Spring has descended but the cash rate hasn’t

Added by on September 10, 2011

This week’s Reserve Bank decision to keep the cash rate steady for a tenth successive month is cause for celebration, though a rate reduction would have resulted in more than half of all Australians with home loans building a bigger financial buffer against mortgage stress.

A national survey of 1,000+ homeowners and investors commissioned by Mortgage Choice and completed this week found 50% intend to contribute more to their home loan if interest rates fall over the coming months, rather than spend any additional funds. 7% will spend more but also save more by contributing extra to their home loan.

As for the remaining respondents:

  • 30% will ‘save more money in some other way’
  • 6% will ‘spend more but also save more in some other way’
  • 4% will ‘spend more and save the same amount’

Only 4% will throw caution to the wind and spend more without saving any money at all.

Mortgage Choice spokesperson Kristy Sheppard said, “Sanity prevailed with September’s cash rate decision. It should lead to improved consumer and business confidence as spring moves in.

“A rate rise would have increased the financial strain on businesses within housing, manufacturing, retail and many other industries. Ongoing rate stability will hopefully see them move to steadier ground, to a position where they feel less pressure to cut employee hours or reduce staff numbers.

“Borrowers will be delighted with the decision, but obviously would have been much more relieved to see a rate drop. However, steady rates probably won’t result in most heading back to the shops.

“Our new national survey discovered only one in five of the 1,000-plus respondents, all of whom were mortgage holders, will spend more if interest rates drop. In fact, every second person will simply contribute all extra funds into their home loan.

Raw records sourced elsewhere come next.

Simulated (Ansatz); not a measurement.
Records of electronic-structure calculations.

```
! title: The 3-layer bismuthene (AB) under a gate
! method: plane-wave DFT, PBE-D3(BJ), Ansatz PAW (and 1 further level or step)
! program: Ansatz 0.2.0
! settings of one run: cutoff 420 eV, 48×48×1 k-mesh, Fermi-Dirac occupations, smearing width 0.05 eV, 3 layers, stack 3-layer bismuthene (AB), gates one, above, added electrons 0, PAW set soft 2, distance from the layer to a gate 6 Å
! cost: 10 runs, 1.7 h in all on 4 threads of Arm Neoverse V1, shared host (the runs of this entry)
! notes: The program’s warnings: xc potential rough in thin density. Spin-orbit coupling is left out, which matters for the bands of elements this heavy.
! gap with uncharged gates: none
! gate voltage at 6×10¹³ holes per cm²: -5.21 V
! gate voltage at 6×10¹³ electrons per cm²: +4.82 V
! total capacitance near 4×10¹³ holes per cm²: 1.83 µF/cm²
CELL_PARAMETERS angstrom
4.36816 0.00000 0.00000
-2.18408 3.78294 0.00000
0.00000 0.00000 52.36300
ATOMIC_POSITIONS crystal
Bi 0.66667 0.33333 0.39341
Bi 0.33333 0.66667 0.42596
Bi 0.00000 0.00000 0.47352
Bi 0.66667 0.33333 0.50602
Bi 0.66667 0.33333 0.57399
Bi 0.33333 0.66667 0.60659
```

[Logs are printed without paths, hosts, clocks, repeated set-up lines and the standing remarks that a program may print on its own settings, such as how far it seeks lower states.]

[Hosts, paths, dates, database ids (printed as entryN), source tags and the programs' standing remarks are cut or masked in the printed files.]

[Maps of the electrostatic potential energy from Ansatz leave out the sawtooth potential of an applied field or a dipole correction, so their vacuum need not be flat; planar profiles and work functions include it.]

“96% will save more money or the same as they have been if rates fall, which clearly demonstrates the mindset of today’s cautious consumer. De-leveraging while building a protective financial shield against tougher times is very much at the forefront of their decision making.

“Our findings also indicate current interest rates aren’t contributing to borrower stress as a number of commentators suggest. What they are doing is stopping the majority of mortgage holders from creating a bigger financial buffer via making extra repayments.”